Ok, so my first week is complete with the new reboot. My counter reflects my new goals: no watching porn for 365 days (forever really, but that seems like a good goal) and no MO for 90 days.
So far, getting rid of porn again was no big deal. I do not crave it. It goes to show that the work I did for almost a year to rid my life of it is still paying dividends. I am not withdrawing, just adjusting. The no MO is more difficult. The fact is, I want sex. But I am able to put the thoughts out of my mind fairly easily. I am on the right track.
My relapse was a few days of letting that stuff back into my life. I was going through a pretty rough time. The fact is, I am an addict with many addictive behaviors. I was going through an adjustment as I was getting rid of alcohol completely from my life (95 days sober now). That put a lot of pressure on me and I used porn as an outlet. Now I feel I like have two of my addictions under control. My third: overeating and using sugar, is an outlet for me now. It is my last addiction to quit. This has caused me to seek out the sources of my addiction and deal with them. But it does not always go to plan.

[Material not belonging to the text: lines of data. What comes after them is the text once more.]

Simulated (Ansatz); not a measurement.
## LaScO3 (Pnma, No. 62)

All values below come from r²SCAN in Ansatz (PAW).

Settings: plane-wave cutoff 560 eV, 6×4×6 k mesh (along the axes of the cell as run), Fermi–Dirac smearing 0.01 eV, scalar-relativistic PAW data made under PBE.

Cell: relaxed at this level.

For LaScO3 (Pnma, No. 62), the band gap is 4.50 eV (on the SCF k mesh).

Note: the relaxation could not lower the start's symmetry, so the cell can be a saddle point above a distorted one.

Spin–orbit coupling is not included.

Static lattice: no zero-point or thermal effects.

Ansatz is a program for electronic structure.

One thing I noticed as I let porn back into my life: It immediately brought back porn brain - the foggy hypersexualized way of thinking and objectifying women. I did not like it and am very happy that I am feeling back to normal after a week (only took maybe 48 hours for me to return to normal). I can attest that that is no way to go through life.
Any way, things are good, one week down. Getting my life back on track.